Nsolo Camp is situated overlooking a sweeping bend of the Luwi River that runs through the north of South Luangwa National Park. A permanent waterhole sits in the dry riverbed in front of camp which is frequented by an interesting variety of wildlife.
Nsolo Camp is situated overlooking a wide bend of the Luwi River. The camp was named after the local honeyguide bird - Nsolo - and is located directly west of the Nsefu Sector of the Park in a sandy area dominated by mopane trees.
Accommodation consists of four individually designed chalets each on raised wooden decks with high thatched roofs and private verandahs. The rooms are very spacious with reed walls that are broken up by bamboo lattice windows, stylish furnishings made using local materials and ensuite open-air bathrooms.
The central chitenje that houses the dining area, lounge, bar and library has been built in the shade of some lovely mahogany and sausage trees overlooking the dry Luwi riverbed. This is the perfect spot for evening sundowners and dinner outside under the stars.
Nsolo is one of the more historic camps in Zambia. It was sited by Norman Carr in 1987 and Shaddy, the Camp Manager and guide, has been studying the wildlife and conducting walking safaris from this camp for over 10 years.
As with Luwi Camp, this is one of the South Luangwa's more remote, luxury walking safari camps and there is only a limited network of roads in this area. As a result most of the gameviewing activities are centered on walking safaris although short night drives are usually offered as well.
The Luwi river system is renowned for its lion population. Various pride territories overlap in this area and the cats use the dry river bed as a thoroughfare and a means not only of locating their prey, who come to drink, but also of locating their rivals who must be warned away.

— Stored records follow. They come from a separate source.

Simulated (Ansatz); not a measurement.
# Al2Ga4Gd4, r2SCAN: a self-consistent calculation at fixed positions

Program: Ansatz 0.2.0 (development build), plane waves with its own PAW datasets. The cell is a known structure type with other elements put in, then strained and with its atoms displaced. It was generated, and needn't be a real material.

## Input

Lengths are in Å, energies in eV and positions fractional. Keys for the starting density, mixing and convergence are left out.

There are few African experiences more exciting than heading out on a walking safari early in the morning, having heard lions calling through the night, finding fresh tracks and following them up. With voices hushed and hearts beating your mind is suggesting there is a lion behind every bush. This is a true African safari experience. This is big game viewing on foot and at its best.
Owned and operated by Norman Carr Safaris the camp combines well with its sister-camps - Kapani, Mchenja, Kakuli and Luwi - where as you would expect the guiding is of the highest quality.